A strong type system is your knowledge about the world, or more precisely, your modeled knowledge about what this world is or contains - the focus is more on data structures and data types, and that's as declarative as it can get with programming languages(?). I'd also call it to be holistic.
A procedural approach focussed more on how this world should be transformed - through the use of conditional branching and algorithms. The focus feels to be less on circumstances of this world, but more to be on temporary conditions of micro-states (if that makes any sense). I'd would call it to be reductionistic.
I love strong types. I love for loops. I love stacks.
GP! Try Rust. Imperative programming isn’t orthogonal to types. You can go hard in Rust. (I loved experimenting with it but I like GC)
GP! Try data driven design. Imperative programming isn’t orthogonal to declarative.
Real talk, show me any declarative game engine that’s worth looking at. The best ones are all imperative and data driven design is popular. Clearly imperative code has something going for it.
and the advantages aren’t strictly speed of development, but imperative can be clearer. It just depends.
I adore Rust. My point isn’t that you can’t have both, but that the two types of programmers have different default approaches to problem solving. One prefers to model the boundaries of domain as best they can (define what it should look like before implementing how it works), one prefers to do things procedurally (implement how it works and let “what it looks like” emerge as a natural result).
Neither is strongly wrong or right, better or worse. They have different strengths in different problem areas, though I do think we’ve swung far too hard toward the procedural approach in the last decade.

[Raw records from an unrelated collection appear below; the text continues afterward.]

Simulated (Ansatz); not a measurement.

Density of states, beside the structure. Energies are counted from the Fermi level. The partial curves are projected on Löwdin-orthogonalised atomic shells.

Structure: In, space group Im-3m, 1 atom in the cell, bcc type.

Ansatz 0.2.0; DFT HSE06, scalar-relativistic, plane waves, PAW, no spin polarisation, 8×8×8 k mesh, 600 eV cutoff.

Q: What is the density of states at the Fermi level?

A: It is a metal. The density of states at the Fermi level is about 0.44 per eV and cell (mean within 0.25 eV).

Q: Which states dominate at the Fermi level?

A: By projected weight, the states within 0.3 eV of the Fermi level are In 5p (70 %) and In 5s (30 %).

It's the difference between "how?" and "what?". A procedural approach describe the step you do something. But not what is the problem you want to solve and why you want to do this to solve it. A declarative approach on the other end, describe the goal and intended solution first and try to make a proper procedure to achieve the goal.
The two approach have their own cons and pros. But aren't explicitly exclusive. Sometimes the goal and solution aren't that clear. So you do it procedurally until you find a POC(Proof of concepts) that may actually solve the problem. And refine it in a declarative way.